Eluay's body was found in his car which was lodged against a tree at the top of a
ravine in Koya, some nine kilometres from the border between the Indonesian province
and Papua New Guinea.
Pictures apparently of Eluay's corpse show his body was bruised, his face darkened
and his tongue sticking out, indicating possible strangulation.

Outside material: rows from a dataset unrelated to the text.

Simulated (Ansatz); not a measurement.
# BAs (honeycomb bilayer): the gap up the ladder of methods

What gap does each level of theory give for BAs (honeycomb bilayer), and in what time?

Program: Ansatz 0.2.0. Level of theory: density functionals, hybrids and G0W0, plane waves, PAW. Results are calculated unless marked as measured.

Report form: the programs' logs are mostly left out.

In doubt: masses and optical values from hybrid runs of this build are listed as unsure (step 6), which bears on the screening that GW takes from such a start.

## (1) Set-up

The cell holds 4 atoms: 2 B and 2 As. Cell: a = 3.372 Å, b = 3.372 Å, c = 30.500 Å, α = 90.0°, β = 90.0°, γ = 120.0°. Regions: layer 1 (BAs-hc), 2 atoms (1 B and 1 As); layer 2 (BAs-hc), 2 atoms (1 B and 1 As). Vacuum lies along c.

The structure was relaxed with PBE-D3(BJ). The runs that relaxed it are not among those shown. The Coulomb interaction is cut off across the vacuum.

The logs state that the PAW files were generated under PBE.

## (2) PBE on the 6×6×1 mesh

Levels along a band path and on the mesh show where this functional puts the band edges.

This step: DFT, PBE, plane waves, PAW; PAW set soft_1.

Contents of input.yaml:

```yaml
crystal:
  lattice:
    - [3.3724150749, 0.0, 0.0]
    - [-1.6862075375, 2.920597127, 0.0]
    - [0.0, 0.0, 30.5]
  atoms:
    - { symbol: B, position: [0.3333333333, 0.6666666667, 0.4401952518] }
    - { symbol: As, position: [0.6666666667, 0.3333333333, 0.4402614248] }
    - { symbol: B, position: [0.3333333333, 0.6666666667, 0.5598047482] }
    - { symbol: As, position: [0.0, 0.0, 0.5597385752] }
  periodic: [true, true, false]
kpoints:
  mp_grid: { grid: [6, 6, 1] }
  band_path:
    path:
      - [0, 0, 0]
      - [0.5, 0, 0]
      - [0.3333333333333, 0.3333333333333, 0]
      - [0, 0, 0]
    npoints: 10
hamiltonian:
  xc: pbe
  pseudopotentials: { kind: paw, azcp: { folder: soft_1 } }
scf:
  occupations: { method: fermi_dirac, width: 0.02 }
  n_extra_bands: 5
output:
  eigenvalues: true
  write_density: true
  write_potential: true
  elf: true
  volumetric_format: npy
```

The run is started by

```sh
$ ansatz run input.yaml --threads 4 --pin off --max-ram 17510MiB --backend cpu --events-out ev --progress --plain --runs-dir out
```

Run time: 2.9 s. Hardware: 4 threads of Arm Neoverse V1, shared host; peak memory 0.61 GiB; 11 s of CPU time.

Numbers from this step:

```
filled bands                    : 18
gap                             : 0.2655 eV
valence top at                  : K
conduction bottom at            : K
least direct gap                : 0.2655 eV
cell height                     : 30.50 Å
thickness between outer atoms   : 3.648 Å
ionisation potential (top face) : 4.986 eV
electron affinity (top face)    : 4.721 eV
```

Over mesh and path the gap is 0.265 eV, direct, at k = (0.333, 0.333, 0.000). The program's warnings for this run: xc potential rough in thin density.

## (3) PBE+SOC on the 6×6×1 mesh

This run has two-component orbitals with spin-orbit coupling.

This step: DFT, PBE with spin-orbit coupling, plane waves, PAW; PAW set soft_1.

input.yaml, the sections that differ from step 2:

Eluay, who chaired the pro-independence Papua Praesidium, went missing after
unidentified men, said to be non-Irianese, stopped his car late on Saturday evening
halfway between Jayapura and Sentani.
Eluay and four other members of the pro-independence Papua Presidium -- Don
Flassy, John Mabror, Reverend Herman Awom and Thaha Al-Hamid -- have been on
trial in Jayapura on charges of subversion for demanding independence for Irian Jaya,
known locally as Papua.
They were arrested and charged around last year's December 1 anniversary of a
declaration of Papuan independence. They were released from detention in March.
Irian Jaya is Indonesia's easternmost province, lying on the western half of New
Guinea island. Local resentment has simmered over the central government's
exploitation of its rich oil, gas and mineral reserves.
Anger has also been fostered by the resettlement in the province of huge numbers of
Javanese, and by the occasional brutality of security forces.
Independence supporters, including Eluay's Papua Presidium, maintain that a 1969
UN-sponsored plebiscite, that reaffirmed Indonesian sovereignty over the former Dutch
territory, was flawed and unrepresentative.
Eluay and the presidium have also rejected a broad special autonomy passed by the
Indonesian parliament in October in efforts to head off pressure for independence.